# How to calculate overnight implied volatility?

I am trying to workout how to calculate the implied volatility of the overnight movement from market close to open. That is, the volatility of the from the closing price $$S_t$$ to the opening price $$S_{t+1}$$.

If we want an estimate of current volatility from close to close, we can use ATM options that are close to expiry, then turn the annualized vol into a daily vol by:

$$\sigma_{daily} = \frac{\sigma_{annual}}{\sqrt{252}}$$

But since the time interval is affectively 1 tick:

$$\lim_{t\to \infty} \sigma_{overnight} = \frac{\sigma_{annual}}{\sqrt{t}} = 0$$

Which obviously has no basis in reality when the stock does jump up/down quite a bit. Rather than using historical measure, how can we use options to get the implied overnight move?

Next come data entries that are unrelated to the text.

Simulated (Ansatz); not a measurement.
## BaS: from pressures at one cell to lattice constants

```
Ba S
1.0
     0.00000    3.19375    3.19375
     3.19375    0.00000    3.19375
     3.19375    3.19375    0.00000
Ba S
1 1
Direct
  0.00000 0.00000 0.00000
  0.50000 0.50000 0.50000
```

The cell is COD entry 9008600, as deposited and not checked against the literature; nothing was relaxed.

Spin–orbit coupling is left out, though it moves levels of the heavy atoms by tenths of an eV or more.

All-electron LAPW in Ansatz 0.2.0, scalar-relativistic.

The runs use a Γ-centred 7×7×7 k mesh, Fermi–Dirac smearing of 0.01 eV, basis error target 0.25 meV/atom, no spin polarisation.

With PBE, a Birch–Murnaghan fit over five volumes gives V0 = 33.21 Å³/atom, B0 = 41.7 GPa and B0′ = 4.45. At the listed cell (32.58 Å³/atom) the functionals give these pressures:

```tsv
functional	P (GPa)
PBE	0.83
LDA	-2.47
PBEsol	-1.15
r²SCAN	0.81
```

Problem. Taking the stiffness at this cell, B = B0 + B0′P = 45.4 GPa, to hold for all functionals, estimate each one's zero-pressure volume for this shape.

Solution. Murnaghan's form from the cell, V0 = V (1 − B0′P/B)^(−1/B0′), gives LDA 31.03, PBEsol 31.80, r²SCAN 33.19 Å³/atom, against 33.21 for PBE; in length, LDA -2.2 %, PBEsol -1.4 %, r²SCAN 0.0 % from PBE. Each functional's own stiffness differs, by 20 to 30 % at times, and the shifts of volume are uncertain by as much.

I am basically trying to get the market’s estimate of overnight volatility

The implied variance you infer at time $$t$$ for an option with expiry $$T$$ is the integral of the instantaneous variances: $$(T-t)\hat\sigma^2(t,T) = \int_t^T\sigma_u^2 du$$ so your request is a bit impossible without extra assumptions (eg. overnight variance is $$x\%$$ of total day variance).

However, in some cases, you may have an option with the same underlier but in a different region which could help you "complete" your term structure.

The limit you created is misleading because:

$$lim_{t→∞}σ_{daily}$$ is defined w.r.t a sequence of values and is not the same as $$σ_{daily}$$, which is a single value and NOT 0 in a squeezed time interval. For example, if the stock is B.M., the vol in time interval $$dt$$ is $$sqrt(dt)$$, which is a part of a sequence which converges to 0 as you squish $$dt$$ but it is itself NOT 0.

There are no options that trade at close and expire at open, so you cannot directly infer what the market thinks about implied vol overnight.

One way is, you will need an estimate of forward vol from open to close tomorrow and subtract it from current implied vol from close today to close tomorrow to get an estimate. However these aren't very very reliable because short term options aren't very sensitive to vol.

One hack is to scale the normal implied volatility by (Historical_overnight_vol)/(Historical_overall_vol).

Implied volatilities by definition is sqrt integrated variance till expiry. There is no way to tell any particular section of time apart.

You can make historical estimates that’s it. Sometimes if there’s an overnight event (like CPI), you need to price it accordingly too. Or if you can find a paired stock/index that trades whole day, you can calculate some proxy vol.